PARIS — Racing to meet consumer demand for its status handbags, Hermès said it will open two more leather goods workshops in France within the next five years, adding 500 more artisans to its payroll.
These are in addition to three other sites already under construction in France, “for which recruitment and training are ongoing,” the company said in a statement on Tuesday.
Investors were spooked last month when Hermès reported a 5.4 percent dip in fourth-quarter revenues in leather goods and saddlery, which it blamed on production constraints and depleted inventories.
Last year, the brand touted “very sustained” interest in its classic Birkin and Kelly handbags, and demand for new models like the Della Cavalleria and the 24/24, with its twist closure.

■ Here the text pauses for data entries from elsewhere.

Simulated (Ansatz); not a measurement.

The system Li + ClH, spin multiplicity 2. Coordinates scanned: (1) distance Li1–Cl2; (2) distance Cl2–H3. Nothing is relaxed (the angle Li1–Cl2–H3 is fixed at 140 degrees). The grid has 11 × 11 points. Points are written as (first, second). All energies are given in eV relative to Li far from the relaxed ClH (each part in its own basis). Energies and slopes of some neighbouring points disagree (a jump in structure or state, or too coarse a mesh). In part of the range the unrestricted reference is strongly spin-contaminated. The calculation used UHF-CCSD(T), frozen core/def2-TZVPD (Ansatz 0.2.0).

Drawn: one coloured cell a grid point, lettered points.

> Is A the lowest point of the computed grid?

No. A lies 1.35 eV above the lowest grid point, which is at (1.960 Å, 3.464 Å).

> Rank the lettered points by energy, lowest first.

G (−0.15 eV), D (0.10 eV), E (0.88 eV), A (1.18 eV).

It is forecasting a 6 to 7 percent increase in production capacity in 2022 at its 52 sites in France.
The two new leather goods workshops announced on Tuesday will be located in Charente, in the municipality of L’Isle-d’Espagnac, and in Gironde, in the municipality of Loupes, and are slated to open in 2025 and 2026, respectively. They will bring to 24 the number of production sites in France for the leather goods and saddlery division.

L’École Hermès des Savoir-faire — the company’s apprenticeship training center accredited by French National Education authority — will expand to the new regions this year and in 2023 to train apprentices in leather goods know-how.
Hermès has opened nine leather workshops in France since 2010, bringing the number of specialist workers to more than 4,300.
The company reported “exceptional” growth in 2021 that pushed it close to 9 billion euros in revenues, further confirming the buoyancy of the sector.
Leather goods and saddlery is its biggest product sector, with revenues vaulting 28.9 percent last year to 4.09 billion euros, accounting for about 45.5 percent of the total business.